Heat the vegetable oil in a large heavy saucepan over medium-high heat. You want the oil to shimmer but not smoke. This means it’s hot enough to start cooking your chicken.
Once the oil is hot, add the chicken pieces, cooking until they’re no longer pink, which takes about 5 to 7 minutes. Remove them from the pan and set aside, allowing the flavors to enhance the gumbo later.
Next, drop in the salted butter and let it melt, swirling it in the pan. Then, whisk in the all-purpose flour to create a roux. This step is crucial, so keep stirring!
Lower the heat to medium or medium-low. Cook the roux, stirring frequently for 30 minutes to one hour, until it reaches a dark chocolate brown color. This deep color adds a rich flavor to your Easy Gumbo.
Once your roux is dark enough, stir in the celery, yellow onion, and green bell pepper. Sauté these veggies until they’re nearly fork-tender, about 5 minutes. The aroma will be heavenly!
Season the mixture with the Cajun seasoning and garlic salt, stirring well to combine. Allow the flavors to meld for a few moments.
Gradually add in the low sodium chicken broth, one cup at a time, while stirring constantly. Make sure the sauce thickens before adding more; this ensures a rich texture.
Bring the mixture to a gentle simmer, uncovered. If the sauce is still a bit thin, let it cook for 5 to 10 more minutes until it thickens slightly.

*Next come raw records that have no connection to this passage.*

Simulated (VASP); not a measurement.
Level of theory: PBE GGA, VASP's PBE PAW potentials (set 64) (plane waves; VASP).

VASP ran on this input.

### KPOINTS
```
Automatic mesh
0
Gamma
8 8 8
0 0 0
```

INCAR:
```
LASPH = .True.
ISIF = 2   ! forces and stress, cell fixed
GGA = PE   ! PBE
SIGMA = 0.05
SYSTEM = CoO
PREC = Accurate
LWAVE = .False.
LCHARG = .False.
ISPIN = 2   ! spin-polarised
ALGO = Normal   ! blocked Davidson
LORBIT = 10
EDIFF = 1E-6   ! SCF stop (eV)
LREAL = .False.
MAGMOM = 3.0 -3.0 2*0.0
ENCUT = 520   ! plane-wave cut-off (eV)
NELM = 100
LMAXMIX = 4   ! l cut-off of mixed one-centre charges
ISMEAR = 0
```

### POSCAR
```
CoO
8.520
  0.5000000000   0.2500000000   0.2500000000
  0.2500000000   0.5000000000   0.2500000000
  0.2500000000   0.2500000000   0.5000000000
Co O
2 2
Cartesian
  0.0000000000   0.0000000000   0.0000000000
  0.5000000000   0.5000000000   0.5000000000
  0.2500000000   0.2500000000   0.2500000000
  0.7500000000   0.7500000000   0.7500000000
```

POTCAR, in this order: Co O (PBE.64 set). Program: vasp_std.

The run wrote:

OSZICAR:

Once thickened, return the cooked chicken and add the andouille sausage back into the pot, allowing it to simmer together.
Finally, add in the raw large shrimp. Cook until the shrimp curl and turn opaque, about 5 minutes. This adds a delightful seafood element to your Easy Gumbo.
Plate your gumbo warm, and if desired, serve it over rice with a sprinkle of green onions on top as an optional garnish. Enjoy every delicious bite!